Pawar spent much of 2019 staring at political oblivion and the threat of his Nationalist Congress Party withering away.

The NCP won just four seats in the 2019 Lok Sabha polls in Maharashtra, its main political base. In the run-up to the Maharashtra Assembly polls, the NCP was in the news for mostly one reason: One or the other ex-MLA or MP from the party was joining the ruling BJP or Shiv Sena. The loss of leaders was even personal for Sharad Pawar: Ranajagjitsinh Patil, a relative, joined the BJP in September. Sharad Pawar was summoned by the Enforcement Directorate in connection with a scam at a cooperative bank in September.
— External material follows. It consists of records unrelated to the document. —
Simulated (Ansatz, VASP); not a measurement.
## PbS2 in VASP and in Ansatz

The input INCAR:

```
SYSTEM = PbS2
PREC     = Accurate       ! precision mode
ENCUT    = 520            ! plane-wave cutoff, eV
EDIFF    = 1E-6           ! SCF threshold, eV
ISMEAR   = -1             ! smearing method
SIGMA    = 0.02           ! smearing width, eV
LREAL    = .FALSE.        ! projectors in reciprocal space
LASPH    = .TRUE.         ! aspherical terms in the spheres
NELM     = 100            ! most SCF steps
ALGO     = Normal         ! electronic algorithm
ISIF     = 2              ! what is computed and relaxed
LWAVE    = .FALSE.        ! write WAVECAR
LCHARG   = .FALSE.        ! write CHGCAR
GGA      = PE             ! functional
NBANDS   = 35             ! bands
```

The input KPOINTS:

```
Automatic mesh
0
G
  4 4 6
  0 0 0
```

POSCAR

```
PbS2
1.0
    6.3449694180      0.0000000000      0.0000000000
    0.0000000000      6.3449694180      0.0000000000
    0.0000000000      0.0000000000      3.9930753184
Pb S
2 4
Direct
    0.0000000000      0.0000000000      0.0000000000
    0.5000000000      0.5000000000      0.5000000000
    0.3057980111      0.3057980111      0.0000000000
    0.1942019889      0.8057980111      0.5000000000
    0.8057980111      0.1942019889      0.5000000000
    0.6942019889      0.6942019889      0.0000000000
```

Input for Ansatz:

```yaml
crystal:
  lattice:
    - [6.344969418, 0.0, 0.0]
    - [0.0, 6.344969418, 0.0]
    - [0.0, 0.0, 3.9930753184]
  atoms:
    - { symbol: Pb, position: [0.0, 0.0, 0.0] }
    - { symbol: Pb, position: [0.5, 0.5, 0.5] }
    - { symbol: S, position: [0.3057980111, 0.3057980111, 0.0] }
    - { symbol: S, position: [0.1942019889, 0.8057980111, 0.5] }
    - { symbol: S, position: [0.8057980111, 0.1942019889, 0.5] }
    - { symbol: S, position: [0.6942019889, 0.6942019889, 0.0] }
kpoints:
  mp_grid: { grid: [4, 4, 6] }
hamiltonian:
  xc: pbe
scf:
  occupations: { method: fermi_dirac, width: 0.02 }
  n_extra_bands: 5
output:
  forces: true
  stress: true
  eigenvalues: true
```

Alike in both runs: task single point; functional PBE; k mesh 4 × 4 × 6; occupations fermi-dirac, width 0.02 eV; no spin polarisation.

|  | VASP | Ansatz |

Adding to Sharad Pawar’s woes, the Congress, which had been the ‘senior’ partner of the NCP in Maharashtra for over a decade, ran a less-than-enthusiastic campaign for the Assembly elections.

Sharad Pawar became the focal point of the opposition campaign, often inviting derisive comments from BJP leaders. The image of Sharad Pawar addressing a rally in Satara in heavy rain became the stand-out visual of the election.

The fact that the NCP won 54 seats in the Assembly polls was almost entirely attributed to Sharad Pawar’s dogged campaign. Sharad Pawar’s reputation as a canny political operator came to the fore in the month-long drama after the declaration of results as the BJP and Shiv Sena strove to make up numbers to form a government.

Sharad Pawar did not appear to flinch even as his nephew, Ajit Pawar, formed a coalition government with the BJP, which lasted a mere three days. Sharad Pawar is credited with being behind the move to make Uddhav Thackeray the leader of the Shiv Sena-NCP-Congress coalition that came to power in Maharashtra in late November.

Dushyant Chautala: When Dushyant Chautala formed the Jannayak Janata Party (JJP) in December 2018 after being expelled from the Indian National Lok Dal, he was joining a crowded opposition space in Haryana. Dushyant and his father, Ajay Chautala, were expelled by the INLD chief Om Prakash Chautala, his grandfather.

Dushyant had named his new party in memory of his great grandfather, Devi Lal, a titan of Haryana politics. In the 2014 Lok Sabha polls, Dushyant had become the youngest MP in Parliament, winning from Hisar at the age of 26.

But the appeal of dynasty did little to help the JJP in the 2019 Lok Sabha polls. The party contested seven of the 10 Lok Sabha seats in Haryana and had an alliance with the Aam Aadmi Party in the remaining three seats. The JJP lost its deposit in six of these seven seats; the only exception was the performance of Dushyant. And even he lost in Hisar by over 3 lakh votes as the BJP won all 10 seats.

Despite the electoral mauling, Dushyant and the JJP adopted an overtly populist campaign line for the 2019 Haryana Assembly polls. This was even as the BJP had set itself a target of winning 75 seats in the 90-member Assembly. The JJP concentrated its campaign on issues close to the Jat community, such as a loan waiver to farmers and pensions for the elderly. The stand-out promise of the JJP was its commitment to promote 75 per cent reservation to local residents of Haryana in jobs. This resonated in a state with an unemployment rate of nearly 30 per cent in August this year.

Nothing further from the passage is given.